The Facebook Eye, Twitter, and Social Media Addiction: Thoughts on Jacob Silverman's Terms of Service

Jacob Silverman's book Terms of Service: Social Media and the Price of Constant Connection made me radically rethink my participation with Blogger and Twitter. I've despised Facebook for years, perhaps in direct proportion to how much my wife, Dr. B loves it. In comparison to the relatively instructive world of film blogging, Facebook kept reminding me of a party that I didn't want to join (even as I might be real-life friends with some of the "friends" otherwise), full of distasteful agendas and opinions, family pictures I didn't want to see, and alarming efforts at self-promotion. Worst of all was being privy to the sad developments in old acquaintances who keep posting cheesy homilies that betrayed all kinds of despair. Facebook comes across as a semiotic wasteland for people seeking importance in increasingly hopeless and disturbing ways.

Still, in the same dubious vein, I have a weakness for writing blog posts and composing link lists. I value writing, and it's a way to get a small readership for something like the kind of newspaper work that I used to do (which paid me a little). As an instructor, I'm often busy during the regular semester, but the summer hiatus gives me much time to brood on precisely who am I stupidly writing for and why. Silverman's book clearly lays out how social media platforms exploit our desire to interact on them, our "informational appetite," and our desire for attention. Silverman explores the drawbacks of getting psychologically caught up in the Pavlovian mini-rewards (all of those likes, retweets, favorites, etc. that we seek) as we try to rise in the media hierarchy of whatever platform we happen to indulge in.

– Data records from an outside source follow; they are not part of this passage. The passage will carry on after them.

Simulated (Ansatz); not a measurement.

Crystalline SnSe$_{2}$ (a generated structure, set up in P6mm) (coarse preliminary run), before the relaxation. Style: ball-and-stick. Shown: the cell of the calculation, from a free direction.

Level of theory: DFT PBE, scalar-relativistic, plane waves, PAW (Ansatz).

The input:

Speaking as a tweeter who has over 3000 followers at the moment, I am not proud of the amount of time I have spent on Twitter for the past 6 years, posting over 17,000 tweets, many of which do link to the worthy work of writers and filmmakers. After reading Terms of Service, I'm seriously considering deactivating my account, especially given the condescending way Twitter now forces me to see a "promoted" ad tweet for every 10 regular tweets on my feed. Silverman gets one to consider why one might spend so much time on a social network, what kind of ant heap one finds oneself trying to climb on top of, and how the entire system is rigged. As he phrases it in his introduction, "Mostly, we're only surrendering ourselves, in the form of data and personal autonomy, to oligarchic platform owners, who sell us to advertisers, data brokers, and intelligence agencies" (x).

Some of Silverman's key points:

a) When we feel like we are playing around on a network, we are actually working, providing content for others to capitalize on.

b) Soon enough, our machines will know us well enough to suggest what we want to purchase next. Thus, what was once a tool will become increasingly and subtly prescriptive.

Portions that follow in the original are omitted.